The analysis of ship behaviour is crucial for the development of maritime autonomous surface ships (MASS) and the new-generation Waterborne Transportation System (N-WTS). The data-driven behaviour analysis of historical data (e.g., radar data, AIS data, CCTV data, etc.) via statistics and machine learning methods is one fundamental method that help researchers learn the behaviour of a ship in a real-life scenario. Knowledge-driven behaviour analysis, on the other hand, is another method used to extract information from navigation rules and regulations, offering valuable prior knowledge about ship behaviour according to such rules. Both methods are important for understanding the traffic behaviour of a ship and can be used to aid the situational awareness of officers on watch onboard, operators in Vessel Traffic Service (VTS), and intelligent machines in MASS or N-WTS.

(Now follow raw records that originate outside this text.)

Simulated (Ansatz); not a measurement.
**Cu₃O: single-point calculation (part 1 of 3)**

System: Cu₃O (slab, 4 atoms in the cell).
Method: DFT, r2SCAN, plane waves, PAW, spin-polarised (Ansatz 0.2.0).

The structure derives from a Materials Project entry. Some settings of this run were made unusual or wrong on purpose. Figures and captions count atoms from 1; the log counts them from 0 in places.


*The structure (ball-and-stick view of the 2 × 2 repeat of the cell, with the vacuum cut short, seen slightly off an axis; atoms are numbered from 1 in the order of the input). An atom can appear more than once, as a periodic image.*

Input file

This Special Issue aims to collate studies that provide new insights on data/knowledge-driven behaviour analysis for MASS and N-WTS, including but not limited to data-driven behaviour modelling, knowledge-driven behaviour modelling, multisource heterogeneous traffic data fusion, risk analysis and management of MASS, etc. A brief overview of all the contributions, emphasizing the main research topics and outcomes of the analysis, follows.

Data-driven behaviour analysis is a powerful tool for learning ship behaviour from large amounts of data, and four papers collated in this SI explore this method.

To support intelligent fishery management and the sustainable development of fishery resources, the recognition of fishing behaviour from massive AIS data is essential. A group of researchers from China and the Netherlands, Zhang et al. [1], proposed a multi-scale behaviour analysis method for fishing behaviour recognition, which is based on historical AIS data. Firstly, the stop points (SPs) and points of interest (POI) of each trajectory were identified, allowing the voyage information of each vessel to be discovered based on the identified SPs and POI. Then, combining the motion and morphological features of the entire trajectory, a logistic regression model for fishing behaviour detection was developed. To verify the proposed methods, fishing log data from ocean squid fishing vessels in Argentine waters (collected in 2020) were used, and the results show that (1) the proposed method provides robust and accurate recognition results; (2) the seasonal changes in squid fishing activities can also be detected. The results reveal the potential of the proposed method for the intelligent management of fishery activities.

The group behaviour of ships sailing in dense waters has attracted widespread attention from researchers in recent years. Zhou et al. [3] proposed a feature-driven spatiotemporal companion pattern (STCP) mining method, which could be used to recognize and detect the activities of groups of ships. Firstly, the trajectory of the ships was rasterized into a set of individual pixels, called spatiotemporal trajectory grid sequences (STTGSs); secondly, filtering rules incorporating constraints on range, time, and distance were designed to define a set of basic pattern candidates; thirdly, a similarity measure was proposed to evaluate the similarity between STTGSs and the basic pattern candidates, and then the behaviour of the ship was recognized by comparing the similarity and the confidence threshold. To validate the proposed method, trajectory data from Taiwan Strait were used, and results show that (1) 825 pairs of associated ships and 225 pairs of accompanying ships were recognized when the grid size was set as 0.05° and the confidence level was set as 0.5; (2) larger grid sizes could contribute to more associated ship pairs and a higher confidence level of the behaviour; (3) accompanying behaviour such as cooperative operation, companion navigation, etc., could be detected using the proposed method. The results demonstrate the performance of the proposed method for identifying group activities in certain waters, indicating its potential in the N-WTS.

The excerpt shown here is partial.